Six-armed snowflakes dancing in the air, ice covered branches glistening under the winter moon, mornings when the world lies still- these are a few of the wonders of winter. More than any other, this season feels magical. It is a time when the world rests and waits before renewing itself in spring. The wonder and magic of the season amazes children everywhere and fills them with questions. Answer those questions and explore winter marvels with these books about snow and snowflakes.
A small girl enjoys the snow in a Millions of Snowflakes by Mary McKenna Siddals. This almost wordless counting book is perfect for the youngest child and celebrates the delight children feel when playing in the snow. Enjoy before you revel in your own snowy play with your child!
In The Night the Moon Blew Kisses by Lynn Manuel and Robin Spowart, a girl and her grandmother go for a night walk while waiting for the snow, which they call moon kisses, to start. The kisses come and the girl and grandmother relish in the experience. This book would be an ideal read before going on your own snowy night walk.
No Two Alike by Keith Baker (board book) explores how no two things are alike starting with snowflakes, but ends with how we are similar in many ways. After reading this book, cut out snowflakes and compare how they are the same and different, and then move on to the other things mentioned in the book. Turn this into a math activity by counting the points or arms on your snowflakes. Be sure to share ways our differences make us stronger, such as the child who is the stronger can help others carry things whereas the child who loves drawing can show others how to draw.
In Snow by Uri Schulevitz, people notice a snowflake falling but dismiss it since it is only one lonely flake. However, the flakes keep falling and falling and piling up to the delight of a young boy. Use the concept of piling up for everyday math by measuring how the snow grows in depth. Make it a winter long project by creating a chart with each day and the amount of snow received that day. At the end of winter total up how much snow and compare how many inches you received with how tall each child is.
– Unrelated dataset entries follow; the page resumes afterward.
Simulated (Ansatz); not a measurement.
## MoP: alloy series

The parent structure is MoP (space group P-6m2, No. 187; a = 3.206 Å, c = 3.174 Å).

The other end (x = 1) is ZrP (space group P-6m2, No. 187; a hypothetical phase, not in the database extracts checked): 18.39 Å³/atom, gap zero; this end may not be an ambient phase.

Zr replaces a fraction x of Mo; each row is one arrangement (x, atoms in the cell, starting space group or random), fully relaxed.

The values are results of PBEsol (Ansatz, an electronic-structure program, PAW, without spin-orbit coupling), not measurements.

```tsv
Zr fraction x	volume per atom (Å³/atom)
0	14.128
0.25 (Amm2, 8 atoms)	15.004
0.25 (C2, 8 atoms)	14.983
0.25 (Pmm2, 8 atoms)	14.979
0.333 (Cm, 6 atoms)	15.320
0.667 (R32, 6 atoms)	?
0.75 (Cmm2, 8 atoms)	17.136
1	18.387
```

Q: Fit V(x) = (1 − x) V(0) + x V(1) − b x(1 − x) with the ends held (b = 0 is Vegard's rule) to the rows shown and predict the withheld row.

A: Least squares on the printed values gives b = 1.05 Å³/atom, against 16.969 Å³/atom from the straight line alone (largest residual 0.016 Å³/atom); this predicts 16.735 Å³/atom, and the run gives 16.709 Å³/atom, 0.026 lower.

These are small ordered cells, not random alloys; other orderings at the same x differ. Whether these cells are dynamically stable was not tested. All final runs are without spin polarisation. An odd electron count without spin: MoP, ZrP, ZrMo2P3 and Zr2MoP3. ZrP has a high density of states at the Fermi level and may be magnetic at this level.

Snowflake Bentley by Jacqueline Briggs Martin tells the story of Wilson A Bentley's discovery of how to photograph snowflakes which gave the world their first glimpse of these tiny, delicate ice sculptures. Create your own photography studio in the dramatic play area with cameras, snowflakes the children make, and a string with clothespins for hanging photographs. Use cardboard to make the cameras Bentley would have used, as well as provide modern ones which are easy to find at thrift stores if you don't already have some. Additionally, you can use the snowflake preserving technique above to let your child(ren) photograph their own snowflakes and make a book of their pictures.
Why is the Snow White? by Heinz Janisch and Silke Leffler creates an imaginative tale of how snow became white. At one time snow was transparent until he sees the color of the flowers and asks for some from each of them. Unfortunately, none will share with him until he asks the white snowdrops who generously give to him. After this, snow cherishes and keeps snowdrops safe as they are winter bloomers. After reading this book start an exploration of color- be sure to share that white is really made when all the colors combine.
I hope you enjoy these books as much as I have finding them! As always, feel free to share with credit to Words Reflected and Kim Bogren Owen on Facebook, your website, or in your newsletter. Please add your recommendations for additional books about snow and snowflakes in the comments.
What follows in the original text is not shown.